How Two Community Foundations Balance Head and Heart While Navigating the Path to Impact
Having spent three days at the Fall Conference for Community Foundations last week in New Orleans, a port city where the line between land and sea is ever-shifting, I’m thinking a lot about balance. That may help me understand my colleagues who lead community foundations better, because balance between the tensions of being responsive or proactive is essential for leadership.
The path between humanistic and technocratic impulses in philanthropy is particularly fraught for two reasons. First, they have to shift constantly between one extreme and the other. Second, there are powerful currents pulling them in either direction. Donations are a built-in performance metric—these leaders need to be accountable to donors and to their community—so they have to document and share impact, pulling them toward the technocratic. But they also have to respond to shifting community needs and donor desires, pulling them toward the humanistic.
Such was one takeaway from a conference session, “Balancing the Humanistic and Technocratic in Philanthropy,” moderated by my colleague Paul Connolly. Other takeaways came from the experiences of the panelists, Clotilde Perez-Bode Dedecker, president and CEO of the Community Foundation for Greater Buffalo, and Eleanor Glass Clement, chief donor engagement and giving officer at the Silicon Valley Community Foundation.

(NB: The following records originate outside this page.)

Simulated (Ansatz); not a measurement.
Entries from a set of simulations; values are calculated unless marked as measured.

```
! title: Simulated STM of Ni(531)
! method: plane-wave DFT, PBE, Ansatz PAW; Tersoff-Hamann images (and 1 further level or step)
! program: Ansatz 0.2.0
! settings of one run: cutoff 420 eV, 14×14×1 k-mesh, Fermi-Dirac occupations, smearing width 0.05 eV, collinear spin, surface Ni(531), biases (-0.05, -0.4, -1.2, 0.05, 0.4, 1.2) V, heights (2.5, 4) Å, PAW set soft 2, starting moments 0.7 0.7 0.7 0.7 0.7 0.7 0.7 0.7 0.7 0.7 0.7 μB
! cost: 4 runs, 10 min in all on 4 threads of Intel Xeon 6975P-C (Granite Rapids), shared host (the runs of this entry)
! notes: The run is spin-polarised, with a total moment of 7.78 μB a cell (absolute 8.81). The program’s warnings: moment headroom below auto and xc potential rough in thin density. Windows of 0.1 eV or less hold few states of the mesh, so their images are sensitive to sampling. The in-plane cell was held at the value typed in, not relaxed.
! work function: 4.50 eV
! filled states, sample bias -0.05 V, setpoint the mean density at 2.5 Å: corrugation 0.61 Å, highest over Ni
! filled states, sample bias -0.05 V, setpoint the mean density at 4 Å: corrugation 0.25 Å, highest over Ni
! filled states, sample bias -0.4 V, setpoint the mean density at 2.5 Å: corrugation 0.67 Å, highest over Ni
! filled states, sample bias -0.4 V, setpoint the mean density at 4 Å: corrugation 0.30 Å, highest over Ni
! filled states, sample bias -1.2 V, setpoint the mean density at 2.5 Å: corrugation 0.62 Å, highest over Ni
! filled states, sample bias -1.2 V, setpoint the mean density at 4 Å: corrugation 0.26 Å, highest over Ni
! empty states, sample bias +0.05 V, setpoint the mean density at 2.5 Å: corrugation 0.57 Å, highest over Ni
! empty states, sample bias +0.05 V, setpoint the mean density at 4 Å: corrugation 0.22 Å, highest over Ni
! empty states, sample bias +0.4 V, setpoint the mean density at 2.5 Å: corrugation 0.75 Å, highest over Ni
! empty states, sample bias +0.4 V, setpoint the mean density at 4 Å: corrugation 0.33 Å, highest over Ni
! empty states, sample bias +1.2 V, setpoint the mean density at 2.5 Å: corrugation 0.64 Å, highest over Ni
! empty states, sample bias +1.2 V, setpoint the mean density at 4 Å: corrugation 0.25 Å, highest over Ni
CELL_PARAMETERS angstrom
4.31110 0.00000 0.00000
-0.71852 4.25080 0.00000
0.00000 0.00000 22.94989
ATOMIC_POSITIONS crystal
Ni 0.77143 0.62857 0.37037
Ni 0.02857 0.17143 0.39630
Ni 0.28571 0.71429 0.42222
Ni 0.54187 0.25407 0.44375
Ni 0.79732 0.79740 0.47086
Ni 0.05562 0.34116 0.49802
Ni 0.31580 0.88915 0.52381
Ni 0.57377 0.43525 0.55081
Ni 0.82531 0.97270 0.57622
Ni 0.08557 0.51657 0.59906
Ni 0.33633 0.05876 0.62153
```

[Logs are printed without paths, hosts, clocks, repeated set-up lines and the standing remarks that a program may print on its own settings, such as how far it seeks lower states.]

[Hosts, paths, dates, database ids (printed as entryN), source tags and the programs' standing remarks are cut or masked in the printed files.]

When Buffalo narrowed its focus in 2008, “counter-intuitively, it created more opportunities for us to affect change, because we were able to forge deeper partnerships with our collaborators,” said Perez-Bode Dedecker. The new focus allowed foundation staff to identify ripe opportunities, such as the Wipe Out Lead campaign, when the foundation convened 30 organizations to learn how high lead poisoning rates in low-income neighborhoods influence the incidence of learning disabilities in children. The foundation co-created the initiative and worked closely with community partners to determine what success would look like and how to measure it. The foundation acted as a convener, facilitator, visibility-raiser, and catalyst to attract resources to address this issue from state and federal funding. “Success comes when preparation meets opportunity,” said Perez-Bode Dedecker.
Silicon Valley chose to strike a balance between proactive and responsive through a community-oriented approach to evaluation. The foundation used a structured, rigorous process to develop an overall evaluation framework and set a goal of developing indicators for each of its strategies and sub-strategies. Such detail can be daunting, so a navigational signal from the leadership was critical. “Less is more,” the head of the foundation told Clement Glass. “Don’t have more than one or two indicators per strategy.” For Clement Glass, this meant “we needed a few meaningful proxies for progress that would resonate with the general public.” With this guidance, Clement Glass led a process during which the foundation convened community members and grantees to identify meaningful on-the-ground measures of success. Those were then winnowed down to identify one or two per strategy and sub-strategy. Rigor and inclusiveness were not mutually exclusive. On the contrary, the foundation’s model of rigor was inclusiveness; it had the discipline and patience to build in community input along the way.
When leaders strike the right balance between proactive and responsive, accountability and learning, being directive and being inclusive, the benefits can be large. How have you struck the balance in your community foundation, and what benefits have you seen from it?
Chris Cardona is associate director of philanthropy at TCC Group.